The study also finds that the average loss from financial abuse such as telemarketing, Internet and mail scams is $30,000, but that 10 percent of victims lost more than $100,000.

A MetLife study of elder financial abuse based entirely on reported cases estimates that total damage from financial abuse of seniors in 2010 was $2.9 billion. Perpetrators included strangers; family, friends and neighbors; and businesses. Most victims were women in their 80s who needed some help with their health care or home maintenance.

According to various studies, we lose the ability to manage our finances as we get older. The most risky period is not when seniors are so demented that they obviously need a caregiver to step in, but when they have mild cognitive impairment and can still handle most aspects of their lives independently. Family members and professionals may not know to intervene or may be reluctant to confront a senior who wants to stay independent.
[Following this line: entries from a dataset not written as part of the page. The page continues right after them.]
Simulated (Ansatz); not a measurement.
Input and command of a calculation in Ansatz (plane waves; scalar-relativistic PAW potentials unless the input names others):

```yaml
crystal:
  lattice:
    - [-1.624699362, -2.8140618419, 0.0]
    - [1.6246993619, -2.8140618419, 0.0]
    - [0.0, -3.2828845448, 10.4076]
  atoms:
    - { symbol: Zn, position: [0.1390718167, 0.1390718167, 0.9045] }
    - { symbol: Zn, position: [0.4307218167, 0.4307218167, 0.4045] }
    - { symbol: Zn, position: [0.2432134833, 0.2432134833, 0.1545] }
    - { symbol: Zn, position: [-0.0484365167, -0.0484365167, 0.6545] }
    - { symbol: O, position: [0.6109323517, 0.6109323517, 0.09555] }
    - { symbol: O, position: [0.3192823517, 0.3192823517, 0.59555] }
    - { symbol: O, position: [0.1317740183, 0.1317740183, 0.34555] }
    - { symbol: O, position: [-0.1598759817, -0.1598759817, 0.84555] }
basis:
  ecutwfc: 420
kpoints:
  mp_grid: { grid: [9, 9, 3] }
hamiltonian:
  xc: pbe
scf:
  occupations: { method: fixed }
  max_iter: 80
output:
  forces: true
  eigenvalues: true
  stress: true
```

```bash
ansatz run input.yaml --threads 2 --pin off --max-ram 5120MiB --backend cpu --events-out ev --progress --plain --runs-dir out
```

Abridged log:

An ongoing study by the National Endowment for Financial Education lists the following early warning signs that financial competence is declining: taking longer to complete everyday financial tasks, reduced attention to details in financial documents, decline in everyday math skills, decreased understanding of financial concepts and difficulty in identifying risk in a financial opportunity.

There are a number of steps lawyers and their clients should consider to defend against financial abuse while also preserving clients' autonomy and financial independence to the greatest extent possible for as long as possible.

Revocable trusts and joint accounts

One of the best ways to prevent the occurrence or continuation of poor decisions by a client or his victimization by others is for someone else to be in a position to monitor account activity. This can be accomplished by the client adding one or more family members to accounts or naming one or more as co-trustees on a revocable trust.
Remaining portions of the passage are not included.